Multiprocess and Model API Pipe
https://github.com/Akababa/Chess-Zero/blob/90a5aad05656131506239388557b9f60d16235a3/src/chess_zero/worker/self_play.py#L33-L41
I see you create max_processes pipe list of search_threads pipes and max_processes execute self play processes with the pipe list. A self player use own pipe list by pop from it. https://github.com/Akababa/Chess-Zero/blob/90a5aad05656131506239388557b9f60d16235a3/src/chess_zero/worker/self_play.py#L86-L87
More ever you keep it going continuously the same pipe list. https://github.com/Akababa/Chess-Zero/blob/90a5aad05656131506239388557b9f60d16235a3/src/chess_zero/worker/self_play.py#L56
Is it ok multiple pop from the same list? Why create the shared list by calling Manager.list and send the list to player, instead of sending pipe list itself? like this:
futures.append(executor.submit(self_play_buffer, self.config, cur=self.current_model.get_pipes(self.config.play.search_threads)))
# and
def self_play_buffer(config, cur) -> (ChessEnv, list):
pipes = cur # without pop
I hear you; I was trying to do that for the longest time before giving up and using shared manager.
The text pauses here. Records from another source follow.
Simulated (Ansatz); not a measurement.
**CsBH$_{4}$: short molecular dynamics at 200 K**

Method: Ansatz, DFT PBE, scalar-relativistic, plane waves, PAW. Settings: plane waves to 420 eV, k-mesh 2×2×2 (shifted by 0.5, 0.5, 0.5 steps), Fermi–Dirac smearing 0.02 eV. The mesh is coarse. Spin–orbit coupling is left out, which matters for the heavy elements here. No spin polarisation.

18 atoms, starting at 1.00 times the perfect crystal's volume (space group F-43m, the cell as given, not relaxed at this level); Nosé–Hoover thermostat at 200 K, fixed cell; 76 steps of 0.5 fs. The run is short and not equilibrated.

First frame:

The processpool will only have 3 running at a time, so it's safe to pop once for each (I append it back in the end). If I'm not mistaken calling get_pipes every time will leak pipes.
Oh, I see append pipe back in the end. https://github.com/Akababa/Chess-Zero/blob/90a5aad05656131506239388557b9f60d16235a3/src/chess_zero/worker/self_play.py#L118 And I think python is not enough implement search tree using multi processing. https://github.com/Zeta36/chess-alpha-zero/issues/13 Is the good result train using SL or RL?
Yeah python is slow but since I already maxed out my GPU usage I will just keep using it for now. When we do distributed self play we will most likely need C++ like leela zero though (@benediamond has already started implementing this part) Supervised, although it may be just luck as I'm having trouble reproducing it. I tried a whole bunch of stuff along the way and sometimes the most unintuitive things just work for no reason.
Thanks reply. I try multi processing search tree select_action_q_and_u part without expanding, is not use GPU and use only CPU. So if has multiple core CPU, this search can be faster in multiprocessing. And are you believe the residual model can be train chess moves is not in the training data with SL? More ever for RL, the residual model can be train chess moves is not passed ever in self playing?
Nice, I look forward to seeing it! I'm not sure what your question is. The SL policy is just 1 for the human move and 0 for everything else. And chess has no "passing" allowed.
My question is that the residual model can be train chess moves on the status, this board status is not in the training data.
https://github.com/Akababa/Chess-Zero/wiki#model-diagram Oh I think I understand now. The board status (except for 3 times repetition) can be inferred from the moves leading up to it. I left out the history planes for simplicity and to combat overfitting.